Great, now I'm thinking and I have so much studying to do but I need to get something out of my head before I make room for more. Now my mind runs in circles a thousand times a minute, not around anything in particular. Well, actually, about an hour from now it'll slow down and land on something, but I have no idea what that will be. Usually it lands on something I'd been avoiding thinking about, so I'll be a whole lot of fun in about an hour when I head to some chemistry review.
I don't really know about the definition of happy anymore. Maybe I've gotten used to not expecting it, and even if I'm laughing I don't consider myself happy anymore. It's hard because I know Jordan like the back of my hand, but I'm already so much closer to Gina because she and I feel the same under the surface, that we're looking for a different world than this one. I can work all day with Jordan, making up stupid joked and laughing about things that really aren't that funny to anyone who's gotten more than five hours of sleep or has a different major, but I miss some of myself until I go work out with Gina at night. Then we don't even have to talk, but it just feels better because we're sharing the thoughts that we need the most, the hopeful and adventurous and ambitious ones. There's only so much I can do to keep myself busy, because I know that's what I'm doing and it becomes similar to a lucid dream - sure, you're dreaming, but what's the point if you know you're doing it?

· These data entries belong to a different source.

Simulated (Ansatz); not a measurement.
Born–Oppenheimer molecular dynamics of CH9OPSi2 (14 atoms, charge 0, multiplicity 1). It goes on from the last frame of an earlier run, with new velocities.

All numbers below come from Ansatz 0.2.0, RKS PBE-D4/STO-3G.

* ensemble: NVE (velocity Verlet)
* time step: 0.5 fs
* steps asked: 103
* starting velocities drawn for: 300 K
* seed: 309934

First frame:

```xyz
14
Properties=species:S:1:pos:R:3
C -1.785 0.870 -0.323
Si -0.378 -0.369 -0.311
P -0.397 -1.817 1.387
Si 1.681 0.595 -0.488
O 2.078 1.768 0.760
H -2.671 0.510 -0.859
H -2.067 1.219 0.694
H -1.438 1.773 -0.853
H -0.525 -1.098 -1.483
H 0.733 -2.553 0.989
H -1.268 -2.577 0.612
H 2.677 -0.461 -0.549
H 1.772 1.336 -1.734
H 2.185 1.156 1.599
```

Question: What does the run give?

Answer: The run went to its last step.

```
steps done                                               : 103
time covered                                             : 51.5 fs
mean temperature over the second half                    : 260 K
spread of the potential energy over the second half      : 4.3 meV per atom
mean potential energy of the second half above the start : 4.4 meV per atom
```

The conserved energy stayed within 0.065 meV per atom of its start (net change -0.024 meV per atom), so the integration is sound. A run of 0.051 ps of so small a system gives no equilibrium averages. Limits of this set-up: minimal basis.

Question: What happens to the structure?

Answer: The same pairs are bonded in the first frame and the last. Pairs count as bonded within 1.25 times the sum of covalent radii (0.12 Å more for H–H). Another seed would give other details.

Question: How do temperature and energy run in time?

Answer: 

I think my standards of happiness need to change, because I'm holding them so high that they seem unattainable. And that's probably the way they should be, so that you know it's the real deal if you ever have it, but I know that if I get shot down some more from doing what I want and need, I'm going to be forced to change my standards. That's probably what I'm scared of the most, doing that. People I know have criticized me for having ridiculously high standards for everything, but that's the way I need it.